Garrels: International correspondents a dying breed
Senior Foreign Correspondent for National Public Radio (NPR) Anne Garrels visited Utah State this week to speak about her experiences in covering war as a journalist and share some poignant memories.
Thursday, Garrels spoke at the Performance Hall in the fourth installment of the university’s Morris Media and Society Lecture Series, sponsored by the journalism department.
Garrels has received many awards and high honors for her news coverage of both wars in Iraq, the war in Afghanistan and several other places such as Kosovo and Bosnia, said Utah Public Radio interim director Nora Zambrino, who introduced Garrels.
“Garrels has put a human face on conflict, combining experience in the field with a sharp understanding of the policy debates in Washington,” Zambrino said.
Taking the stage, Garrels said she was part of a dying breed of journalists, comparing herself to a Neanderthal. Her lament was in reference to the “uncertain future” of journalism, specifically the work of foreign correspondents.
“I merely report about the life and death of Americans, I write about the uncertain fate of billions of dollars of your tax money, I report about the world beyond our borders,” Garrels said.
New technology and its influence on the evolution of mass media, has good and bad sides to it, she said. It was a lot easier for police states to control or censor journalists before cellphones and iPods.
Now, foreign correspondents are more capable of getting information to the public. She said learning new technology is important for aspiring journalists but it is not everything.
“What doesn’t change is the imperative that you ask good questions, that you have something to say and you say it well,” Garrels said.
“We do have standards, clear standards, which we try to uphold,” she said. “I fear that the revolt against the media is that many in America, now, don’t like questions and information that make them uncomfortable,”
There is a current trend in the media, she said, of information being repeated and used by several people for their own purposes. To uphold journalistic integrity, information found on the Internet must be checked.
“Americans are, more and more, seeking outlets that are opinion masquerading as facts,” she said, “outlets that confirm already held biases and beliefs.”
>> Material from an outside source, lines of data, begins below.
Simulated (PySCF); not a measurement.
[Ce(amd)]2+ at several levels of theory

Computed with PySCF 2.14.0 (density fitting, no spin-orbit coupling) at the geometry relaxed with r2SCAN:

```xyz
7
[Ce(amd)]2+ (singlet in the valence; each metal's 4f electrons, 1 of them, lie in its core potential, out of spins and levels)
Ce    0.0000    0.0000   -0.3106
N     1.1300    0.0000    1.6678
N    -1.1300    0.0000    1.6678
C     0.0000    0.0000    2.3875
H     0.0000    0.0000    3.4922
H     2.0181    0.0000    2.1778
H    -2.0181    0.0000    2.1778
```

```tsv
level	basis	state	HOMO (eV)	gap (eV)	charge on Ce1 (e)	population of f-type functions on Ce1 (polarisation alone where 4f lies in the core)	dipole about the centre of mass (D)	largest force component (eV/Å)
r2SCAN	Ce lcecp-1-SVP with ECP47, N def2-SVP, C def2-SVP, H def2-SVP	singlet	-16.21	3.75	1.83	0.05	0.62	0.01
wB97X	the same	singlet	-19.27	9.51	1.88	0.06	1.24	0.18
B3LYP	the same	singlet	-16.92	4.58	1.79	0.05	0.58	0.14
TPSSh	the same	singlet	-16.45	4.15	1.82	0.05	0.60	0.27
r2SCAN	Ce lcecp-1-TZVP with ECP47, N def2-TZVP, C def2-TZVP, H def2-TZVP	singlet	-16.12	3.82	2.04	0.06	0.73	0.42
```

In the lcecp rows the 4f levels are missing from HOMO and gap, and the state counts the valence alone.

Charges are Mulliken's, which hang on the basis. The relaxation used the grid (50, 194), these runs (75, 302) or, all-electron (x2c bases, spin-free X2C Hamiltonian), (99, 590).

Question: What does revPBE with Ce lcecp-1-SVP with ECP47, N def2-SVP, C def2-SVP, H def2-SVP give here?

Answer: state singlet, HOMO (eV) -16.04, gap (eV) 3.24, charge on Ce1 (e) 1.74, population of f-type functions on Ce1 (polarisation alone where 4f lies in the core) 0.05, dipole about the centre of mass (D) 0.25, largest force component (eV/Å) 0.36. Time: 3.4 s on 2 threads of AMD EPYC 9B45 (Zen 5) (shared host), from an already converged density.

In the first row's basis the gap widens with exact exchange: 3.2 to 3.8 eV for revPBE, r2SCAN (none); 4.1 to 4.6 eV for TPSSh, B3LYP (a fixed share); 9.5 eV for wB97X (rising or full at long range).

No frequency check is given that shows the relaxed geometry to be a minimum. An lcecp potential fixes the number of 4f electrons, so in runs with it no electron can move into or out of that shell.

Cutbacks in foreign reporting result from a lack of funding for Internet media sites and the decline of the mainstream media. Garrels said she was lucky to be with NPR for the past 25 years, where there are adequate tools to do her job.
Embedding, or “hanging out” with the military in places like Baghdad during wartime, is how foreign correspondents gather information. Garrels said she was able to get information to Americans that the military would have otherwise withheld if she would not have been there.
“We need as many experienced witnesses around the globe as possible, and I use the word experience advisedly,” she said. “I know I’m a much better reporter than when I started … only by being on the ground, can you truly report on events.”
Garrels said she stayed in Iraq for six years because simply making phone calls could not have substituted for actually being on the ground, reporting.
She said some of her best stories came from talking to people and not knowing where the conversations would end up.
One night, she said, she was embedded with some soldiers and had the opportunity to record them talking about their lives, where they were from and what they were afraid of. The next day, two of the soldiers were killed.
I had all of this tape and I was in communication with the families,” Garrels said. “I sent them all this tape of the last night with their sons … I couldn’t possibly give them back their sons, but I gave them their last moments.”
After Garrels gave her lecture, the audience was invited to ask questions. One audience member asked if any of her reporting was edited or censored. She said there were certain things she was forbidden from doing, but no information was held back.
Another audience member said Garrels would make a great commentator and asked what subject she would address if she was.
She said, “Well, I’m not a commentator, I’m not a witty, snappy shouter, I would never make it on Fox News.” Garrel’s response was met with laughter and applause from the audience.
Thank you for your interest. I intend to come back and haunt you somehow,” Garrels said. “This is a very, very special place and I really mean it.”